Illustration by Abro
Illustration by Abro

Ask any Pakistani about Pak-China relations and it is likely that they would respond by saying that the Pak-China friendship has been a reality from the moment the Chinese communists defeated the nationalists and set up a communist state in 1949. 

Indeed, in 1951, Pakistan became the first Muslim country to recognise communist China (People’s Republic of China or PRC). But before that, Pakistan had also set up diplomatic relations with the Republic of China (ROC) which was formed by the defeated Chinese nationalists and would be known as Taiwan. 

It was the ROC that was recognised by the US, and a majority of Western governments kept the PRC out of the United Nations for over a decade. Yet, it was India which had recognised communist China almost a year before Pakistan did so. What’s more, India was also one of the first countries to snap ties with the ROC, something Pakistan would do a year later. 

A history of early Pak-China relations shows that India and the US were key players and catalysts in forming ties that exist today

According to Professor of Modern Chinese History Arunabah Ghosh, in his article for Harvard University’s Centre of History & Economics, relations between communist China and India remained cordial throughout the 1950s. And despite the fact that, in 1956, Pakistan’s then prime minister Huseyn Suhrawardy signed a friendship treaty with the PRC, communist China remained neutral in the cold war between India and Pakistan.

But it is the period between 1958 and 1962 which is not only the most intriguing in the context of Pak-China relations, it is also one which has been completely forgotten, or maybe even systematically erased. 

Farhat Mahmud in his 1991 book, A History of US-Pakistan Relations, writes that after taking over power in 1958 through a military coup, Field Marshal Ayub Khan was quick to consolidate the country’s relations with the US. According to Mahmud, Ayub signed a bilateral security agreement with the US in March 1959 allowing the US to set up military bases in Pakistan. 

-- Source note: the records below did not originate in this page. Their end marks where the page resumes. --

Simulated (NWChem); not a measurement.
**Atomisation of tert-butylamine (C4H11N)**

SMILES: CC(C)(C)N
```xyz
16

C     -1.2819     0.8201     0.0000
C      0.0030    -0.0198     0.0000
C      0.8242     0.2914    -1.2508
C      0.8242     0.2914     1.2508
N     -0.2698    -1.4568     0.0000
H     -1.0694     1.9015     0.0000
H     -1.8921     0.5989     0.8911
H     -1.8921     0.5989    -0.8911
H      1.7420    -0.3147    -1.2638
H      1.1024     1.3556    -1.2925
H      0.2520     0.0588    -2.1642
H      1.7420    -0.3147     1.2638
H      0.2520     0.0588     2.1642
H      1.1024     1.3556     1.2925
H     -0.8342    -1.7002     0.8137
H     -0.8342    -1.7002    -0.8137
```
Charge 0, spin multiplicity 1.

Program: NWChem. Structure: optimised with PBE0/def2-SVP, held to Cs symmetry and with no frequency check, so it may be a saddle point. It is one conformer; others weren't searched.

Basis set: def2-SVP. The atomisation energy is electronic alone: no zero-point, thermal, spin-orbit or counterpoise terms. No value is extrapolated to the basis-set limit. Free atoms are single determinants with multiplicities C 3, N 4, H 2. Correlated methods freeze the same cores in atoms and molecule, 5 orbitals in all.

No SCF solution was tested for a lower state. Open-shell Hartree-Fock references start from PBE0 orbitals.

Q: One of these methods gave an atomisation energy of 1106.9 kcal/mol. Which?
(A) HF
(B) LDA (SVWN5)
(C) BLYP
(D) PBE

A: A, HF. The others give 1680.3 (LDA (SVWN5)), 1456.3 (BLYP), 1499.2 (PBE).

The PRC launched a protest against Pakistan because it believed the bases were to be used against communist China and in support of the ROC. Mahmud writes that Pakistan “was following the US plot to create two Chinas.” He then adds that, in April 1959, Ayub offered India a defence agreement for the joint defence of India and Pakistan against external threats. This further heightened the concerns of PRC, he says, which feared that the US was planning to surround China with the help of Pakistan and India. 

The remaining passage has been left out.